Data Day Project 3
TL;DR
Pick a dataset, any dataset…
…and do something with it. That is your Data Day 3 assignment in a nutshell. More details below.
The long version!
For Data Day 3 you should carry out analysis on a dataset (or multiple datasets) of your own choosing. The goal is for you to demonstrate proficiency in the techniques we have covered in class by applying them to a new dataset in a meaningful way.
The goal is to show that you are proficient at asking meaningful questions and answering them using data analysis techniques, that you are proficient in using R, and that you are proficient at interpreting and presenting the results. You do not have to apply every procedure we’ve covered (and you can use techniques we haven’t officially covered in class).
The project is very open ended. There is no limit on what tools or packages you may use, but I expect that you will make heavy use of the packages we covered in class, particularly the tidyverse
packages.
Exploratory data analysis components
As part of your work, you should:
Summarize your dataset, using functions and explain in your own words.
Explore the variables in your dataset that you will explore as a part of your project. Generate relevant summary statistics and visualizations.
Create compelling visualization(s) of your data in R. A single high quality visualization may be acceptable (with approval), but it is more likely that you will generate several small visualizations. Pay attention, as well, to your narrative presentation. Neatness, coherency, and clarity will count.
- Regardless of what you submit as your final visualizations, you should expect to create many visualizations in your Quarto as you pursue understanding of the dataset and communicating about what you learned about it’s content.
Create at least two linear regression models to explore the relationships between variables in your dataset.
All analysis must be done in RStudio, using R, and presented in a report in a Quarto document (the report file is on the Brightspace assignment page for the Data Day 3 report). You will also give a presentation in class that can be done using Quarto slides (in which case the html will be displayed) or Google slides or PowerPoint (in which case your slides must be converted to PDF).
Data
Choose a manageable dataset. This means that the data should be readily accessible and large enough that multiple relationships can be explored.
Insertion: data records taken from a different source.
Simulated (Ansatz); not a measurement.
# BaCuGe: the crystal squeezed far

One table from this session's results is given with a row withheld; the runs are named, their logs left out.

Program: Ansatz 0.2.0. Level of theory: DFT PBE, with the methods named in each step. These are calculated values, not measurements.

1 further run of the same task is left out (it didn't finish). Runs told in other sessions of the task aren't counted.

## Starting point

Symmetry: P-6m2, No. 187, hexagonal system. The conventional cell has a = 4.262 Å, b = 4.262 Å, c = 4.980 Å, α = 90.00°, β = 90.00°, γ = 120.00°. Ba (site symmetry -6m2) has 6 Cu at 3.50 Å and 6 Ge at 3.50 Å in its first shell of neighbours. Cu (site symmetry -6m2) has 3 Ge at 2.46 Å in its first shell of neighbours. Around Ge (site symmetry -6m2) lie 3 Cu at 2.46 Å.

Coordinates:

Your dataset should have at least 50 observations and at least 10 variables.
The dataset should include categorical variables, discrete numerical variables, and continuous numerical variables.
It is possible that you will need a few datasets that you combine for elements of your analysis (consider the
nycflights13
data that involves several datasets).
If you are using a dataset that comes in a format that we haven’t encountered in class, make sure that you are able to load it into R as this can be tricky depending on the source. If you are having trouble, ask for help before it is too late.
Do not reuse datasets that we have already used in examples, homework assignments, exams, or labs.
Below are a list of data repositories that might be interesting to browse. You are not limited to these resources, and you’re encouraged to venture beyond them, particularly if none of the datasets below are aligned with your area of interest.
- FiveThirtyEight
- TidyTuesday
- NHS Scotland Open Data
- Edinburgh Open Data
- Open access to Scotland’s official statistics
- Bikeshare data portal
- UK Gov Data
- Kaggle datasets
- OpenIntro datasets
- Awesome public datasets
- Youth Risk Behavior Surveillance System (YRBSS)
- PRISM Data Archive Project
- Harvard Dataverse
- If you know of others, let me know, and I’ll add them here…
Deliverables
- Report – Your final RStudio Project file with your Quarto document - due May 23rd, 11:59 PM – submit a .zip file containing:
- the .qmd file,
- rendered .html (troubleshoot until the file renders)
- along with your data
- Presentation - slides due May 12th, 1:00 PM; presentations will be May 12th and 13th (as needed) – submit either
- Option 1: a PDF of PowerPoint slides or Google slides, or
- Option 2: a .zip file containing the slides.qmd file, slides.html file, slides_files folder, libs folder, data folder, etc. A folder with a Quarto slides template can be found here (link).
Project Document
The document available in on the Brightspace assignment page, DataDay3-Report-SP25.qmd
, gives you a sketch of what should be in your project document, including introduction, data information, and data analysis.
Introduce your purpose and research question(s).
Describe your data. Include a summary of its characteristics.
Data analysis including code, interpretations, and summary of your findings.
Presentations
Each person will present a presentation of no more than 10 minutes. You should have a slide deck built using PowerPoint, Google Slides, or Quarto. In the presentation you will lay out the question(s) you wanted to answer and your initial hypothesis about the answer(s); the dataset(s) chosen and why, including necessary steps to clean and combine datasets; explain your analysis approach and why you chose those analysis steps; discuss what you learned, and what the answers were to the questions you started out with. All slide files must be turned in on the night before Data Day 3, and everyone should be ready to present during class time. We will do as many presentations as possible that day and the remainder on the following day. The presentation order will be randomly determined.